Who’s your audience?

In my view most thought leadership should be directed toward Innovators and Early Adopters. But it depends on your services, clients, and business model. For some firms, the Late Majority and Laggard audiences may be fertile markets (though by then the content should probably be more of a purely how-to nature than inspiring, hey-look-at-this material).

Why is this my view?

True thought leadership, by definition, aims to present new ways of addressing new or existing problems and opportunities. It leads readers to new processes, methods, solutions, and gains. So, a lot of thought leadership will naturally target organizations, functions, and individuals at or toward the front end of the adoption curve.

A lot of it, but not all of it. That Early Majority represents a huge opportunity. They want and need to know what the Early Adopters are up to. The risk-taking, cost-incurring ways of the Innovators scare most of the Early Majority (and terrify the Late Majority and the Laggards). But the Early Majority will read stuff that tells them what’s working and not working for the Innovators and Early Adopters.

Ready? Aim.

So, when you target your audience, think deeply about them. Yes, you need to identify their positions, functions, and types of companies. But you also need insights into their thinking and motivations. The technology adoption curve can help you toward those insights.
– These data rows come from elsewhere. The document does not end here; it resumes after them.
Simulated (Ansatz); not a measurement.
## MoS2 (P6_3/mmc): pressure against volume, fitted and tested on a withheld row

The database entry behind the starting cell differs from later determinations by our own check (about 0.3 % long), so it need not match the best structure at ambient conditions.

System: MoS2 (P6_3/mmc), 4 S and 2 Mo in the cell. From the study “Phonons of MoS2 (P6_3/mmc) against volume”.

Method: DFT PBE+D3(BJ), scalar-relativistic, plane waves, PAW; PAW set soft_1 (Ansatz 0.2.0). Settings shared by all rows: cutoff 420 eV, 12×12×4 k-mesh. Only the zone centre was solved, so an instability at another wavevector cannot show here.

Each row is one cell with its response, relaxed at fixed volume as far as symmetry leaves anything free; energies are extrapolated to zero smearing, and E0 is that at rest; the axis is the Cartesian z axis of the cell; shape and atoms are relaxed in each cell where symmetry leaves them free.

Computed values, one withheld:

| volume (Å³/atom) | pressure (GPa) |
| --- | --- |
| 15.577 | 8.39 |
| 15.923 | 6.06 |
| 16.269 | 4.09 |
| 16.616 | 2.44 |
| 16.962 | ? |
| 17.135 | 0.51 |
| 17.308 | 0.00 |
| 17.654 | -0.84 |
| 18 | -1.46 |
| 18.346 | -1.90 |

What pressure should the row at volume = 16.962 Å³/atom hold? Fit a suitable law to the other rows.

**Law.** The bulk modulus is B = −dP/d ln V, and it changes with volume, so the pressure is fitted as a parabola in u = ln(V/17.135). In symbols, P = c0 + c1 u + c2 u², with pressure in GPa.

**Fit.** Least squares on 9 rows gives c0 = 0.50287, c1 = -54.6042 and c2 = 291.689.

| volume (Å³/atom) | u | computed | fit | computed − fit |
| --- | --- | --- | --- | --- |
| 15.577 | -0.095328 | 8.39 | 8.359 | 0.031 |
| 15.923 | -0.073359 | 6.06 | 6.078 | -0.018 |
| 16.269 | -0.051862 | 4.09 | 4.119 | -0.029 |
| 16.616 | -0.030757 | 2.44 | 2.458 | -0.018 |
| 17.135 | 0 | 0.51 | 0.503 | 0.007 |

A final, very important thought: When you are crafting thought leadership, it is tempting to try to focus on a really large audience. But that’s not always the best approach. It’s also easy to discuss a topic at too basic or too advanced a level, or to strike the wrong tone for a given audience.

Thinking about where your readers sit on the adoption curve, given the topic you’re discussing, can help you hone your message far better than scattershot approaches that “aim” for the largest readership.